Psychometric goals of pilot studies

1) Developmental growth within and across sites. The goal is to select measures that show strong evidence of developmental change both within and across individuals and for which we observe neither floor nor ceiling effects across the full age range. As a minimum threshold, we suggest correlations between raw scores and age-in-months of r > .3.

2) Within-test reliability, computing Cronbach’s alpha for caregiver report questionnaires (or omega for measures with weighted scoring). All caregiver report measures should achieve alpha > .7 within site for at least two of the three sites. If one site shows low alpha, we will evaluate potential adaptation or translation issues.

3) Test-retest reliability. The Germany test site will administer a subset of measures a second time at a delay between one week and one month, All measures should achieve test-retest reliability > .60 for inclusion in the final battery.

4) Construct validity. For the behavioral assessment constructs for which we have three or more measures, we will fit a within-site latent-variable model. We will assess loadings on each task as well as error variance.

5) Measurement invariance. We will assess the degree of invariance in the factor structures of our instruments’ loadings across age and culture both within-construct (across different measures of the same construct). Where appropriate we will also examine within-measure invariance (across different items in the same measure). We do not establish strict cutoffs for invariance but we note that different degrees of invariance will lead to different constraints on the interpretation of the models proposed in (2) LEVANTE Scientific Aims.

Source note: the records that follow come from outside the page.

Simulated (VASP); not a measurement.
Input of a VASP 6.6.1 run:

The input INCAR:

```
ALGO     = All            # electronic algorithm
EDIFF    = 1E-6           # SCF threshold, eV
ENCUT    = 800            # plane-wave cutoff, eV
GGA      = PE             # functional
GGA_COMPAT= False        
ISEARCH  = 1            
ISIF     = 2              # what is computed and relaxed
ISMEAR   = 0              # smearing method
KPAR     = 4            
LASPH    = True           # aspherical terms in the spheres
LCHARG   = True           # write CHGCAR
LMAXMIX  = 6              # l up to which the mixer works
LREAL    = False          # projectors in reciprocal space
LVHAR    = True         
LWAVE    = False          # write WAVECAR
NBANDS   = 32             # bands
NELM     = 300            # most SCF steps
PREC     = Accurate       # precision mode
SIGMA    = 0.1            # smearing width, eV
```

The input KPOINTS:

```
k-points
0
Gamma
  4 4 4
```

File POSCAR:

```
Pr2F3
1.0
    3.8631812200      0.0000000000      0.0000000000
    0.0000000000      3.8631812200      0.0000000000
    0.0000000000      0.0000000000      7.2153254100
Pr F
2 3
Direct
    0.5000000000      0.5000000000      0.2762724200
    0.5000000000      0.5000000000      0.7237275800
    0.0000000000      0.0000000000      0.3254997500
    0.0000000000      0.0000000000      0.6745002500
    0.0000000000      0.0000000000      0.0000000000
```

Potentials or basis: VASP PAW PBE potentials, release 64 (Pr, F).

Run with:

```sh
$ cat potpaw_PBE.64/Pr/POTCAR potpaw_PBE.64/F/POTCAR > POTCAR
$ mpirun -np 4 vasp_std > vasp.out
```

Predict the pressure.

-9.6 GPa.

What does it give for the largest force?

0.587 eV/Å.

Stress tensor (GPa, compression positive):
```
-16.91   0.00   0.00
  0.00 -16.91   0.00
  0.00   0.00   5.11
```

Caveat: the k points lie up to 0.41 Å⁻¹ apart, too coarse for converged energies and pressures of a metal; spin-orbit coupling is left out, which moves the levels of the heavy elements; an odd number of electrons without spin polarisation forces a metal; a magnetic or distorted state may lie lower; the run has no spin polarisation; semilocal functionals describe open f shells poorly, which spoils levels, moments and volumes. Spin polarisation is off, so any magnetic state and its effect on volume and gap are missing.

6) External validity. Colombia and Canada test sites will likely have access to school grades for individual children, and in the case of Canada may have access to standardized tests. We will look for correlations between latent constructs derived from task clusters and site-specific corresponding measures at r > .6.

7) Test bias. Within those measures that make use of multiple items with different content, we will explore culture- and gender-specific item effects. We will use differential item function (DIF) models to ask about the presence of items that do not appear to function appropriately across these grouping factors.